Please note that I am not affiliate with his youtube channel.
I am looking to open a TSFA account where I can trade long Put and Call options. What options do I have?
I wish I could offer some takes, don’t trade here!
Are you going to stay fully invested for the next 5-10 years?
The stock markets have blessed us with huge returns in the past 2 years and a drop will just bring returns back to the multi year averages.
Do you have a plan to lock in some profits here, like: trim positions, cover calls, collars?
Yup, staying investing and no plans to change/trim/sell major positions. I might trim some REITs a bit but that’s like a few hundred shares here or there. Nothing major to change for sure.
Count you P’s and Q’s when transferring equities from a non-registered account to your TFSA.
You can not take a loss on an equity when transferring. In that case you are actually better to sell the stock and transfer the money. Then you can claim the loss.
The opposite is not true though. If you have a gain on the stock at the time of the transfer you will be assessed for a cap gain.
No logic to it but that is the way it is.
Correct. I believe the same thing and wrote about it on my site before. You’re better to claim the capital loss if you have one, carry-forward, vs. in-kind transfer.
How are you investing in the TFSA for 2021?
Correct me if I am wrong but I believe that you can not sell for the loss and then transfer the money to your TFSA and re-purchase the same stock. You have to wait, I believe, three months before you can purchase the same stock. Otherwise you loose the ability to claim the lose.
This would only apply if you wanted to claim the lose but still wanted to hold the stock for a potential comeback. A lot can change in a three month waiting period.

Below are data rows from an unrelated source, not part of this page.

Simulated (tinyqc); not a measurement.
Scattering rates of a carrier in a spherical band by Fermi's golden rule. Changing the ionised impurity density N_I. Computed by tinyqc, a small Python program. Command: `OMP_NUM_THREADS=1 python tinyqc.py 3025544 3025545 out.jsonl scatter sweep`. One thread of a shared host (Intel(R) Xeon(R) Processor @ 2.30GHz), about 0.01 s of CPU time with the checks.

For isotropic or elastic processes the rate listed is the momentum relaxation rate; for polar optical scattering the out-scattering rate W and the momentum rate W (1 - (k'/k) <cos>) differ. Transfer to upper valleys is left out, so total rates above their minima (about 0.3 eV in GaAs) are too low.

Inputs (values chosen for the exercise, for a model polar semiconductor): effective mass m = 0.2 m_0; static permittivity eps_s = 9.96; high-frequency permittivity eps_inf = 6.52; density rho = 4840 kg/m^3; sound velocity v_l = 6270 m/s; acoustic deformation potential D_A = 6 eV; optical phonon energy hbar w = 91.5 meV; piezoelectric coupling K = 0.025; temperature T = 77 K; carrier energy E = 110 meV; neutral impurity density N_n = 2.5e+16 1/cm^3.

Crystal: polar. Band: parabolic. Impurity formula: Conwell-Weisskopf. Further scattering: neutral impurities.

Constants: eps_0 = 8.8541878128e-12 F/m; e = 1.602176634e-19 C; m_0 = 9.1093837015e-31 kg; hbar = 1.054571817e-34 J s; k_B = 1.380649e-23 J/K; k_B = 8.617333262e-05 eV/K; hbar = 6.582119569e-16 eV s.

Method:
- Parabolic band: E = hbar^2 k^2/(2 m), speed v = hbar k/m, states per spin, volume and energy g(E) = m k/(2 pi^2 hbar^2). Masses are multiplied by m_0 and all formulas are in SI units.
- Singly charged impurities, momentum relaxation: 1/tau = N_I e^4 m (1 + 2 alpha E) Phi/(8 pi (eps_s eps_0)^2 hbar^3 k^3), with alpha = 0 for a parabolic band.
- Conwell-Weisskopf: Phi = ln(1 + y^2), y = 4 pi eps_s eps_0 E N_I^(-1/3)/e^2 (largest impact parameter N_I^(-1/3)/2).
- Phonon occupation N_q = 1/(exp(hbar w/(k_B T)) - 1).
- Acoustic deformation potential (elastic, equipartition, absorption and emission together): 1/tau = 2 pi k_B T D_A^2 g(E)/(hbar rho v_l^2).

I recall there is a superficial loss rule on that one – they do apply to TFSA and RRSP. re: if you sold a stock, you can’t buy back that same stock within 30 days.
Yes, lots can change in a few days, weeks or months!
TFSA feels like a gift from the government, and it does not usually give out gifts. still trying to figure out the catch while i’m working to max it out! For RRSP i have big concerns. A lot of information on the web, but it is rarely mentioned that you lose favorable taxation of divs and capital gains. I was staying away until i saw your blog. now planning to deploy it for the US portion of my portfolio.
Andrey, I do think the TFSA is an absolute gift of an account. I mean, tax-free income and growth? Where is that possible other than your home/primary residence?
You do lose the favourable taxation with CDN dividend paying stocks and you do lose capital gains reporting essentially since the TFSA offers tax-free money 🙂
Nothing wrong with U.S. portfolio portion. Just beware of withholding taxes on U.S. assets. The IRS doesn’t see the TFSA as a retirement account.
I’m a bit of a contrarian to your readers. We are in the RRSP camp and have comparatively very little in our TFSAs. We will eventually max them out by that tax advantage of the RRSP is part of our tax strategy right now with real estate.
Good stuff Maria. I could be wrong, but I suspect you haven’t fully taken advantage of the TFSA yet because you’re focused on building your portfolio (re: RE) in other ways? You can’t do it all – right? 🙂
First thing I do every January: max out RRSP, TFSA and RESP.
Thanks for the mention Mark! Really surprised to see us getting more than $2,700 in dividend income in October. 🙂
Love your picks for dividend stocks Mark! Normally when I try to find “dividend stocks”, I look at the historical performance and they all seem mediocre but the 5 you pointed out all have good historical growth AND a decent dividend. Good stuff!
Thanks Jeff! Happy reading the site and let me know if you have more questions!
We still have room to maximize the RRSP. Once this is over, TFSA will be next. It doesn’t mean we are leaving TFSA behind, as every month, we transfer a small portion to let the money grow tax-free.
Thanks for the update, Mark. I will check the 5I’s promo.
Feel free! And if any questions about any promos, talk to the companies directly and mention my site 🙂
I feel TFSAs to be maxed first are best for me/us but at the end of the day, tax-free (TFSA) and/or tax-deferred (RRSP) investing is outstanding.
How is your Brazil condo build coming along?
Thank you, Mark. I will do that 🙂
We have lots of contribution room, and felt the need to reduce the tax bill. In the next two years this will change, and the focus will be TFSA.
The condo will be ready in December. Unfortunately, we won’t be there to get the keys, but hopefully next year we will visit. Wait for the pics 🙂
I’ll looking forward to your pics for sure 🙂 Stay well back and stay in touch.
Can’t go wrong with maxing out the TFSA, I usually end up maxing out the new year’s contribution room early in the year. Have a good weekend Mark
Nope, TFSA is a great retirement account!
Great advice to max out TFSA as early as possible at the beginning of the year, with quality DG stocks. Thanks for the mention.